The GDELT Project

A By-Station Visual Chronology Of The Top Visual Themes Of Television Evening News 2010-2019 Using Cloud Video + Inference API

Using the new visual entity graph constructed by having the Cloud Video API watch a decade of evening news broadcasts on ABC, CBS and NBC in the Internet Archive's Television News Archive, what can we learn about the most significant visual themes of each evening? Yesterday we demonstrated how we could have BigQuery identify the most significant terms per day using TFIDF. Alternatively, we can use the Cloud Inference API to perform a much more powerful statistical analysis to surface the top 10 most meaningful visual labels of each evening's coverage on each station. Even more powerfully, we can use the same queries for interactive exploration to understand more about the findings we unearth.

We start by creating a temporary BigQuery table and translate the per-minute visual labels of the visual entity graph into the Cloud Inference API's format, creating five entity types, representing all entities seen each minute, only those entities seen for at least 5 seconds during that one minute interval, those entities seen at least 10 seconds during that minute, at least 30 seconds and at least 50 seconds. This allows us to examine everything from all entity co-occurrences, even fleeting co-occurrences in which an entity that appears for an entire minute co-appears with an entity that is visible for just one second, on through entities that appear for the majority of a minute together.

The final results can be seen below:

 

TECHNICAL DETAILS

How did we create the lists above?

Once again we start by creating a temporary BigQuery table and using a sequence of queries to translate and reshape the BigQuery version of the Television News Visual Entity Dataset into the format used by the Inference API.

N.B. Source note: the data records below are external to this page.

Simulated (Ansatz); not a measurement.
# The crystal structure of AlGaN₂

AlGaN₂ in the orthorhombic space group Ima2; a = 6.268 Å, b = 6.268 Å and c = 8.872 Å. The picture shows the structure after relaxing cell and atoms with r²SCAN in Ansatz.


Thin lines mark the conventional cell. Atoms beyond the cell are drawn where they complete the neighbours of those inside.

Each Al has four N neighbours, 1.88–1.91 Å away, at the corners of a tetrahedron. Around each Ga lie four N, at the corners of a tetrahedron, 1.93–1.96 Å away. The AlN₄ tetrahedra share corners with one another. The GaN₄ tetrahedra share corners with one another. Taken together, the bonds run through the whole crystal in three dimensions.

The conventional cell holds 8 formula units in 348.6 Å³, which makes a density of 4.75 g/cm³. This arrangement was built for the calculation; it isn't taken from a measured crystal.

Once again we use FARM_FINGERPRINT() to generate unique numeric IDs for each "group" and in this case we define a "group" as the native resolution of the television news entity dataset: a station-minute.

First, we translate over the station and show names for each station-minute into our new temporary BigQuery table (set your query settings to append to a new table):

SELECT FARM_FINGERPRINT( CONCAT(station,CAST(date AS STRING)) ) group_id, 'Station' data_name, station data_value, date start_time FROM `gdelt-bq.gdeltv2.vgeg_iatv`
SELECT FARM_FINGERPRINT( CONCAT(station,CAST(date AS STRING)) ) group_id, 'ShowName' data_name, showName data_value, date start_time FROM `gdelt-bq.gdeltv2.vgeg_iatv`

Next we translate over the entities, creating five different entity types, reflecting entities that appeared for 1, 5, 10, 30 and 50 seconds, respectively, during the given minute of airtime. This allows queries that surface relationships from cursory to systematic.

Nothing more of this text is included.